Update, 23/05/2016: There weren’t any major new features introduced at 2016’s Google I/O developer conference to Android N. Instead, Android N Preview 3 largely fixes bugs and irons out a few instability issues, to the extent that Google now says you can safely use Android N on your main phone without any worries.
One small thing that was added, however, was the ability to display different Chrome tabs in each half of the screen in split-screen view. To access the feature, you need to be in split screen view to start with, then tap the three dots in the top right of the screen and select the “Move to other window option” at the very top.
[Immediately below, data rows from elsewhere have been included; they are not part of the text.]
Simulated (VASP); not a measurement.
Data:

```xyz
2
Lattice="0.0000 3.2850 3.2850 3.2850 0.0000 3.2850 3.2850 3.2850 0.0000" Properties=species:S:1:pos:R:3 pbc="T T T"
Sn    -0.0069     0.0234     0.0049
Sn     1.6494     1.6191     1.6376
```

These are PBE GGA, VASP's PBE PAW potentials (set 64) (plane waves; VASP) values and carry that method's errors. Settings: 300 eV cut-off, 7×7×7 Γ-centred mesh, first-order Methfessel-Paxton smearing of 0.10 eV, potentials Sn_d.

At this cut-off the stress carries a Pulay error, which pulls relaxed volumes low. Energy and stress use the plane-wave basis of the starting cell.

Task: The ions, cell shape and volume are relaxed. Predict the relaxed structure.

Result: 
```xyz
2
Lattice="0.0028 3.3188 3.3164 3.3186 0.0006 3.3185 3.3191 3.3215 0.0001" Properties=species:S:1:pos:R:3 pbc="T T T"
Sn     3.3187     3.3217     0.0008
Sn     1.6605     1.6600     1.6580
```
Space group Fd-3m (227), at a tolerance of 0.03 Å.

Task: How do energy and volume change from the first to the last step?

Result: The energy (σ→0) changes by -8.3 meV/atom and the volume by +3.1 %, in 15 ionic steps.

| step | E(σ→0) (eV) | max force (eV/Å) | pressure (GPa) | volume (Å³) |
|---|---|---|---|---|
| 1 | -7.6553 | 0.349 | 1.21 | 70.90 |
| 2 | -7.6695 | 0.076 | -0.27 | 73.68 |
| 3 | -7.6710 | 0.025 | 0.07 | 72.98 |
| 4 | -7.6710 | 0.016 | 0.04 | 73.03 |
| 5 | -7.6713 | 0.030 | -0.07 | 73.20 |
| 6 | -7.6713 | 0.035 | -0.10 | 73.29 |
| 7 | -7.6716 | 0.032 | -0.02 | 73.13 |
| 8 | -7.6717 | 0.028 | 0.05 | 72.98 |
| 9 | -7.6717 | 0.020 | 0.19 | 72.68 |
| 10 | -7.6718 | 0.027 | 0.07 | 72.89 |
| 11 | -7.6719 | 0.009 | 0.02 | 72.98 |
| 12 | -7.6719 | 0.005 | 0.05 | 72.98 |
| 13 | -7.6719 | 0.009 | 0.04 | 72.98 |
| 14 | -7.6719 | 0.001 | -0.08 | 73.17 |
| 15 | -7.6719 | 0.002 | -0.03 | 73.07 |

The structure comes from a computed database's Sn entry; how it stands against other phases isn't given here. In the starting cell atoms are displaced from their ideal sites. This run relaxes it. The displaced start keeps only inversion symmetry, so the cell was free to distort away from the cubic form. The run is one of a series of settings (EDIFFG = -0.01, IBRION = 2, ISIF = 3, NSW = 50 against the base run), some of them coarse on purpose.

Every spring, Googles gives its app developers (and brave early adopters) the opportunity to try out the upcoming version of Android, its smartphone and tablet operating system. This year, with Android N, things are different. Rather than posting a downloadable image online, which you need a fair amount of technical know-how and time on your hands to install, Google has opened Android N to everyone with a compatible device.
You can still install Android N from a standalone image if you really want to, but the new system makes the whole process much easier. In theory, once you’ve enrolled for the update, your device will receive an OTA (over the air) update every time there’s a “milestone release” allowing you to keep fully up to date with every new feature Google rolls out, giving everyone – no matter how techy – a taste of the subtly different future.
And, now that Android N has hit “Preview 3”, Google is finally recommending intrepid early adopters install the software on their main handsets. I’m still not convinced that it’s for everyone. After all, some instabilities are bound to remain.
So the question remains: is it worth taking the plunge and installing it anyway, or should you wait for the final version to roll around later in the year?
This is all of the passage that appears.